Posthumously, and privately, Rand's work is used in the institutions of education --despite being shunned by textbook conglomerates. Although not every dead writer has an organization dedicated to encouraging continued reading of the work, Rand does. Interestingly, The Ayn Rand Institute willingly sponsors educational interaction: sponsoring both essay contests and, in some cases, book donation. On the telephone, the institute personnel are friendly and seem interested in being helpful -exactly the opposite experience one routinely has with textbook publishing institutions. That the second hand looters of American literature and elitist dogmaticians of the American Literary Canon would  choose the pose of hegemony should come as no surprise.

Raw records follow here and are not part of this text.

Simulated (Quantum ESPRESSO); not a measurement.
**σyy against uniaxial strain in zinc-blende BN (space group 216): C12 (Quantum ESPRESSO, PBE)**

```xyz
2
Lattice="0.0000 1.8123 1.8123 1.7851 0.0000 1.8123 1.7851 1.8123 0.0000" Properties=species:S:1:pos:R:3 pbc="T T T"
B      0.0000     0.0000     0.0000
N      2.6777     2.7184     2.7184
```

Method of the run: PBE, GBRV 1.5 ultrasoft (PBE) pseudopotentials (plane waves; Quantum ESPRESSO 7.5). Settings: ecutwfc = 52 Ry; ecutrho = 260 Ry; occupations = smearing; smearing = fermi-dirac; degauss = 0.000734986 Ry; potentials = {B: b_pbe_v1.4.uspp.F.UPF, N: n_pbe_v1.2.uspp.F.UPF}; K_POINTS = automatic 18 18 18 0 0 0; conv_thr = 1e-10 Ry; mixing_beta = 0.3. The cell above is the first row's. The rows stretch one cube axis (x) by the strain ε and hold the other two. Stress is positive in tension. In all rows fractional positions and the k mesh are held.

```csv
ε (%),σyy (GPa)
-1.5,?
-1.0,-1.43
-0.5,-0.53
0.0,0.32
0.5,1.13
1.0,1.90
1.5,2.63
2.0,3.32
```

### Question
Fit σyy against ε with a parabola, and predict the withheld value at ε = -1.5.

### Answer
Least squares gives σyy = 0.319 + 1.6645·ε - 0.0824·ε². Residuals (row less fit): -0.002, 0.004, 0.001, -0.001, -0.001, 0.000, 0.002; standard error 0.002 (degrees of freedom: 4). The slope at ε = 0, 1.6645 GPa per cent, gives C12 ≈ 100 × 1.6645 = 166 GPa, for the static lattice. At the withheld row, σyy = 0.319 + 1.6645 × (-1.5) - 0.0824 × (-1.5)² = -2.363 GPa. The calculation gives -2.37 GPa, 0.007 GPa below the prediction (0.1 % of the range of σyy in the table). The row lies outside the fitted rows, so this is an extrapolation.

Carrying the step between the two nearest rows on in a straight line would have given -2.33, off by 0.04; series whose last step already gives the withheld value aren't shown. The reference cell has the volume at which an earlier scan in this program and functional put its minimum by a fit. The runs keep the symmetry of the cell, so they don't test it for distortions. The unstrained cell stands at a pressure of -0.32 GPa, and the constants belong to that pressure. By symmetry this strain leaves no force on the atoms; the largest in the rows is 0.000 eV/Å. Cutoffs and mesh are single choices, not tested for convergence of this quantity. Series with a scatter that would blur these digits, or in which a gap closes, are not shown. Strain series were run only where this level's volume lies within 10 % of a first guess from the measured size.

  Rand's socio-political philosophy is given through the speeches of the characters, with pro and con given classical rhetorical weight. Rand spent the last part of her writing life working in expository format, but most of the exposition given through the speeches of characters rather thoroughly  informs the reader of Rand's primary tenents. What is most enjoyable in these speeches are both those which laud the  superlative and those which castigate the triflin', no-account, sorrier citizenry:
       […] whining rotters who never rouse themselves to any effort,
       who do not posses the ability of a filing clerk, but demand the  
       income of a company president, who drift from failure to failure
       and expect you to pay their bills, who hold their wishing as an
       equivalent of your work and their need as a higher claim to
       reward than your effort, who demand that your strength be   
       the voiceless, rightless, unpaid, unrewarded  slave of their
       incompetence […] that yours is only to give,but theirs only to  
       take, that yours is to produce, but theirs to consume,
       that you are not to be paid, neither in matter nor in spirit, neither 
        by wealth nor by recognition nor by respect nor gratitude […]
                                                                                                               (453).
  A recitation of this passage drew hosannahs from a number of working folk, as did many other passages quoted from Rand. One person said Rand  convinced her that it was not necessary to compromise upon mediocrity. Is this the lesson censored from the American Literary Canon?
  Although Rand's three fictional works mentioned here are far from perfect -this reader found the sex scenes grueling and unpleasant ("the diamond band on the wrist of her naked arm gave her the most feminine of all aspects: the look of being chained." (Atlas Shrugged 136))-there is far more in Rand's work that is uplifting to those chafed by the pressures of assimilation than in shelf after shelf of self-help drivel:
      […] vicious nonsense. Just weakness and cowardice. It's so easy
      to run to others. It's so hard to stand on one's own record. You
      can fake virtue for an audience. You can't fake it in your own  
      eyes […] it's easier to donate a few thousand to charity and to
      think oneself noble than to base self-respect on personal  
       standards of personal achievement. It's simple to seek
      substitutes for competence --uch easy substitutes : love, charm,
      kindness, charity. But there is no substitute for competence
                                                                                     (Fountainhead  606).
  Is this the sedition requiring censorship by the American Literary canon -that the Ministry of Culture would have us
      kill [our] capacity t o recognize greatness or achieve it […that we
      would no longer see] the great is the rare, the difficult, the
      exceptional. [Are we to] set up standards of achievement open to
      all, to the least, to the most inept -and stop the impetus to effort
      in all men, great or small […]stop all incentive to improvement,
      to excellence, to perfection (Fountainhead  635).
  If we do value cultural excellence --whether or not individual readers find it in Rand per se -- we are obligated to be passionate about literature:  to ignore the restrictions imposed upon us and to read widely, to read passionately, to insist our literature demand our thought, and to live true to our personal standards that value literature, value culture, and value the efforts of a mid-twentieth century author writing between the volatile periods in our country's history now called the tragedy of the Great Depression and the shameful events of the McCarthy era.